Jackson Katz (Ed.M., Harvard) is a former all-star football player who was the first man at the University of Massachusetts Amherst to earn a minor in women's studies. He is the founder and director of MVP Strategies, an organization that provides gender violence prevention training to colleges, high schools, professional and college sports teams, community groups, corporations, and the U.S. Military (including the first world-wide program in the history of the Marine Corps). He has lectured at hundreds of schools and colleges across the nation. [1]


Description

In his film, "Tough Guise," Jackson Katz uses an important image from another film: actor Frank Morgan as the Great Oz, being discovered at the controls of his larger than life wizardly image. Far from the great and powerful wizard he claimed to be, Morgan's character is an average man who found himself transported to a strange and fantastical land, and felt pressured to meet the expectations of its inhabitants. Such is the case for boys growing up in America The pressure to meet stereotypical images of manhood can be a precursor to negative behavior, said Katz. Power is a common component of male identity, but often it is misunderstood and misused.

"Violent masculinity is a cultural ill in the U.S.," he said. "How do we change the climate? Men need to stand up and speak up."

In the language we use, the images we see and the belief systems we hold, we conclude that female victims of violence should be the focus of prevention programs, Katz said. While women do deserve support and assistance, it is men who should be at the center of violence prevention education.
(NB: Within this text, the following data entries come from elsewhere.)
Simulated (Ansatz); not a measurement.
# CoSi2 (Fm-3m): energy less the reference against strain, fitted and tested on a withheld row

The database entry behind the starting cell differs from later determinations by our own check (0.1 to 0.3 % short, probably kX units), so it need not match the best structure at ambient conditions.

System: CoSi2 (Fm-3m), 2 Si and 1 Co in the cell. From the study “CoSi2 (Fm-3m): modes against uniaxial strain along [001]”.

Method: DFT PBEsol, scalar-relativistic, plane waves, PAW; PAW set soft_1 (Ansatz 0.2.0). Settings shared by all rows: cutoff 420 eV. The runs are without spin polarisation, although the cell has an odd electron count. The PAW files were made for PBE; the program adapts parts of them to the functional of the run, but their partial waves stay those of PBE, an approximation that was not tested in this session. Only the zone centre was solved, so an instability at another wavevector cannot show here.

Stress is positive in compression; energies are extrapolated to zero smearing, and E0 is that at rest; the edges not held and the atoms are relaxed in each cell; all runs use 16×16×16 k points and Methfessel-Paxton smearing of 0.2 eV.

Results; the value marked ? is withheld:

His Mentors in Violence Prevention program addresses ways in which young men in high school and college can change their thinking by personalizing "female" issues surrounding violence and holding peers accountable for their behavior. The program in used in classroom and college/professional sports sessions across the country.

Katz believes men have the power and responsibility to change society's views about what it is to be a man.

"It is important for us to pull back the curtain and take a sober look — both at the images of masculinity and what's behind them." He said.